The Kawhi Leonard era in Toronto is on pause before it ever officially began.
The Raptors and LA Clippers announced Thursday that their blockbuster trade centered on the two-time Finals MVP has been placed on hold and will not be finalized until the NBA completes its investigation into whether the Clippers circumvented the salary cap, according to ESPN.
The two franchises agreed to the deal on June 30 on a package that would send Leonard back to the city where he won the 2019 championship. The Clippers would receive Brandon Ingram, Gradey Dick, unprotected first-round picks in 2031 and 2033, a 2027 first-round pick swap and two second-round picks. Nine days later, the deal is frozen — and the reason cuts to the heart of the biggest scandal hanging over the league.
Why Toronto Refused to Assume the Risk
The hold did not come from cold feet on either side. According to the Raptors’ statement, the league office told Toronto that completing the trade now would mean the franchise “would assume the risk of any potential outcome of the investigation impacting Kawhi.”
Rather than accept those terms, the Raptors chose to wait for the investigation to conclude. That decision makes sense the moment the package is laid out.
Toronto is not just sending out two rotation players. The unprotected 2031 and 2033 first-round picks are the kind of assets that can define a rebuild if things go wrong, and both convey years after Leonard’s playing career will have ended.
If the Raptors finalized the deal and the league later voided Leonard’s contract or suspended him, Toronto would have surrendered its future for a player it might never get to keep — with no recourse.
Viewed through that lens, Thursday’s announcement is less a setback than a hedge. The Raptors are protecting the exact assets that made the trade painful to construct in the first place.
What Both Teams Are Saying
Both organizations were careful to signal that the partnership itself has not soured. The Raptors said in their statement that they remain eager to bring Leonard back and want a quick resolution for their players, organization and fans.
The Clippers, for their part, projected confidence that the transaction survives the process.
“We expect the trade to be finalized following its conclusion,” the team said in its statement to ESPN, while once again denying that any money was funneled to Leonard and describing the franchise as a victim of fraud committed by Aspiration co-founder Joe Sanberg. Sanberg has been convicted and sentenced to 14 years in prison, per ESPN.
The team’s statement also acknowledged the collateral damage of a process now stretching past the 10-month mark, pointing to the uncertainty facing both fanbases and the players whose futures sit in limbo while the league works.
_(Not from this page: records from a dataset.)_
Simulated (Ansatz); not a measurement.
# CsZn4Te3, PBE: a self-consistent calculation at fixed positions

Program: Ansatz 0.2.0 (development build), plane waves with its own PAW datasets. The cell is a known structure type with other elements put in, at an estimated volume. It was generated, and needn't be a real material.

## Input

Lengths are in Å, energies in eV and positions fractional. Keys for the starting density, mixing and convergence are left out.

The Aspiration Investigation, Explained
The NBA opened its investigation in September after journalist Pablo Torre reported on Leonard’s endorsement arrangement with Aspiration. The league is examining whether a $28 million endorsement contract between Leonard and Aspiration Fund Adviser LLC — a company that went bankrupt earlier this year — violated league rules.
The questions run deeper than one endorsement deal. Aspiration also held a $300 million, 23-year endorsement agreement with the Clippers organization, and team owner Steve Ballmer personally invested $60 million in the company.
Ballmer has denied knowing about Leonard’s arrangement, and both Leonard and his uncle and business adviser Dennis Robertson have been interviewed by the league’s investigators.
The probe is being conducted by outside counsel, and there is no firm timetable for its completion. An NBA spokesperson did offer ESPN a window Thursday, saying the league expects the firm “to finalize its work in the coming weeks.”
What Happens if Kawhi’s Contract Is Voided
The nightmare scenario — for both teams — is a finding that leads the league to void Leonard’s contract. That outcome is the only one that genuinely threatens the trade, and it would ripple far beyond Los Angeles and Toronto.
Leonard, 35, is coming off the most prolific scoring season of his career, averaging 27.9 points per game across 65 appearances, per ESPN. A seven-time All-Star and seven-time All-NBA selection, he remains one of the most valuable playoff performers alive when healthy.
But if his contract were wiped out in mid-July, he would hit a free agent market that has already spent its money. League-wide cap space has largely evaporated a week into free agency, meaning a voided deal would leave a top-15 player shopping for a salary no one has the room to pay.
Anything short of a voided contract points the other direction. Sportsnet’s Michael Grange reported Thursday that the deal is still expected to be completed unless the contract is voided outright — a framing that suggests fines, lost picks or even a suspension for Leonard would delay the trade rather than kill it.
The Players Stuck in the Middle
The awkwardness here is difficult to overstate. Ingram and Dick have known for more than a week that their organization traded them, yet both technically remain Raptors with training camp less than three months away.
Leonard, meanwhile, has been acting like a Raptor already — he was in Toronto on Tuesday for Kyle Lowry’s retirement press conference, a public appearance that read at the time as a soft launch of his second act with the franchise.
Every additional week of investigation extends that limbo, and it lands hardest on the two players headed the other way. Neither Ingram nor Dick can be integrated into the Clippers’ offseason program, and Toronto can hardly build around players it has already agreed to move.
What Comes Next
The most concrete date on the calendar is Tuesday, when the NBA’s Board of Governors meets in Las Vegas. There is some hope around the league that a resolution arrives by that meeting — an aggressive timeline, but one consistent with the spokesperson’s “coming weeks” language.
Commissioner Adam Silver has been signaling for weeks that the end is near. Speaking before Game 1 of the NBA Finals, Silver defended the independence of the investigating firm while acknowledging the process had to close.
“At some point, we have to wrap it up,” Silver said, adding that the Clippers and the other 29 teams need finality to operate.
That finality now carries a trade with it. Until the firm files its findings, one of the biggest deals of the offseason — and the immediate future of a franchise icon, two displaced players and a decade of Toronto draft capital — sits in a holding pattern.
For a league that just watched Giannis Antetokounmpo and Jaylen Brown change teams in the same window, the most consequential move of the summer is the one that suddenly is not allowed to happen.